New technical solutions for ventilation in deep quarries Текст научной статьи по специальности «Строительство и архитектура»

UDC 622.271.3.42

New technical solutions for ventilation in deep quarries

Sergey G. SHAKHRAI1, Georgii S. KURCHIN1®, Alexander G. SOROKIN2

1 Siberian Federal University, Krasnoyarsk, Russia

2 Krasnoyarsk Motor Transport College, Krasnoyarsk, Russia

The paper discusses the issues of ventilating in deep quarries caused by the intensification of blasting operations at great depths, the increased distance of ore truck transportation to the daylight area, constant change in the geometrical parameters of the quarry, its microrelief and direction of mining, and increased isolation of the mined space from the environment. We provide a brief analysis of the current tools for forced airflow in deep quarries, which showed that the use of forced ventilation is often challenging since it leads to high energy consumption, high level of noise exceeding the permissible parameters, and high speeds of forced air flows may blow the dust off the quarry surfaces.

The article presents methods and tools developed at the Siberian Federal University for intensifying the natural airflow in deep quarries by changing the air density at the entrance and exit points of the pit, as well as heating the shady areas using mirrors and solar energy, which do not interfere with mining and blasting operations.

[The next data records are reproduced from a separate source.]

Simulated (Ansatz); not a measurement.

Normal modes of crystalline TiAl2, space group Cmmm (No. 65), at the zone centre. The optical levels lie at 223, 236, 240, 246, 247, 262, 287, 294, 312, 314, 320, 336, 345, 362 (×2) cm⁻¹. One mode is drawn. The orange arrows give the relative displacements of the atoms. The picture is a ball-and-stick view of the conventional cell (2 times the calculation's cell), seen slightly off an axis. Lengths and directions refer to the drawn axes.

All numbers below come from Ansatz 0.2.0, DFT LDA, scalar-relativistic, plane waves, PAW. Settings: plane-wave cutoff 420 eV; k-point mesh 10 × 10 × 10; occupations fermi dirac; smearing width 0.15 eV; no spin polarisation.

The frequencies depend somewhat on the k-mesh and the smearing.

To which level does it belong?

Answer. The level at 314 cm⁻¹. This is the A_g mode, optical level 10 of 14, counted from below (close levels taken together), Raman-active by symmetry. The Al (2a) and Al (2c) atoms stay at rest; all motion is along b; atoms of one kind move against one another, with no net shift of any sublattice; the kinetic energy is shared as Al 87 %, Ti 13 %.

Key words: deep quarry; ventilation; change in the density of the wind flow; humidification of the air; mirror system; solar power

How to cite this article: Shakhrai S.G., Kurchin G.S., Sorokin A.G. New technical solutions for ventilation in deep quarries. Journal ofMining Institute. 2019. Vol. 240, p. 654-659. DOI: 10.31897/PMI.2019.6.654

Introduction. One of the peculiarities of mining the deep and ultra-deep open pits is the deterioration of working area environment caused by:

• reduction of the influence of wind and heat forces, ventilating the open pit;

• intensification of blasting operations due to increasing rock mass strength occurring at great depths;

• increased distance of ore truck transportation to the daylight area, which is one of the main sources of air pollution due to gases and dust;

• intensified gas desorption under the influence of pressure relief and rock failures caused by mining operations [16].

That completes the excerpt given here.